There’s not much to split these cars in terms of front seat space, though of the two, it’s the Clio that feels airier and slightly more spacious. In the back seats, meanwhile, the Yaris can offer more room for passengers’ knees, but less for their heads. Having said that, neither car feels particularly roomy – if you need to carry adults regularly, you might be better off with a Skoda Fabia. 

The Reanult Clio pictured here has slightly better headroom than the Toyota Yaris in the back, but neither is best in class if you need  space in the back seats.

Both of these cars’ boots are about average for the class, though the Yaris’s is on the small side. The Clio’s, meanwhile, is a more useful shape, with a load bay that’s longer, so better suited to bulky items, and shallower, so you don’t have to bend over as far to lift out heavier loads.

You shouldn’t have any trouble finding a good driving position in either car, and in neither front seat did we suffer from any aches and pains after an hour or so behind the wheel. Were we splitting hairs, however, we might mention that the position of the Clio’s arm rests gave it a fractional edge in the comfort stakes on a longer journey. 

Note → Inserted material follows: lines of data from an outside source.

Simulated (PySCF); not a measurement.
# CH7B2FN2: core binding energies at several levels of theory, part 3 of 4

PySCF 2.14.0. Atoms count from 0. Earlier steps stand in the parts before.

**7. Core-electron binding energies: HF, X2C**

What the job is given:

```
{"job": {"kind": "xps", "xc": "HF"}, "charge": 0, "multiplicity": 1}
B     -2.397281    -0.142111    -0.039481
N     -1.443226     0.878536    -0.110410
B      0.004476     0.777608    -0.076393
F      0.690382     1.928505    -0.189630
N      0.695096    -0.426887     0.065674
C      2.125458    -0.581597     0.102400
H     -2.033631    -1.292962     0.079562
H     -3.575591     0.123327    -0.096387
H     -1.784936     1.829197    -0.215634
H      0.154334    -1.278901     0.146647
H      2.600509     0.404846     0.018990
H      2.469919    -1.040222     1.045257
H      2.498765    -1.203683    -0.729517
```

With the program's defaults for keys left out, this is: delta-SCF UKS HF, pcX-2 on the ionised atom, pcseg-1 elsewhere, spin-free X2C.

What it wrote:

The Yaris' boot is a little smaller than the Renault Clio's, but is still big enough for most small families. 

On the road

Renault Clio: 4/5

Toyota Yaris: 3/5

Neither of these cars rides perfectly. The Clio lulls you into a false sense of security with its initial softness, but then jars you as it thumps its wheels into potholes; meanwhile, the Yaris’s tauter setup suffers from a subtle background jitteriness that picks up short, sharp ruts even while ironing out larger lumps. 

The Toyota Yaris feels faster than its performance figures suggest, but the Clio is still the punchier car here.

Still, you do eventually tune out both cars’ flaws, so neither is impossible to live with. Where the Clio really wins you back, however, is with the quietness and smoothness of its engine and gearbox. It accelerates with the slickness of an electric car, and it’s rare you can tell the petrol engine has kicked in unless you’re really gunning it.

The Yaris isn’t quite as muted, but even when you floor the throttle the engine’s thrum doesn’t become intrusive. It feels gutsier than its power figures suggest, too, though ultimately the Clio’s extra muscle means it’s the car you’d rather be in for an overtake.

The Clio's steering is a bit lifeless, but the handling is still agile enough to make easy work of a country road.

But while the Yaris is at home around town and on the motorway, it’s less so on a country road. It feels just a little too soft and uncontrolled, and there’s very little feel through the steering or chassis, which makes you feel quite disconnected from what’s going on beneath you. For all that, there’s plenty of grip, and the steering is predictable and direct – it just won’t tempt you into taking the B-roads home.

The Clio is a little better; it too suffers from lifeless, overly light steering, but the whole car feels more agile and better controlled than the Yaris when you’re hustling it along, so while ultimately it won’t be your top choice if you’re an enthusiastic driver, it’s more than deft enough for most small hatchback buyers. 

Safety

Renault Clio: 5/5

Toyota Yaris: 4/5

Both cars get autonomous emergency braking and lane keep assist.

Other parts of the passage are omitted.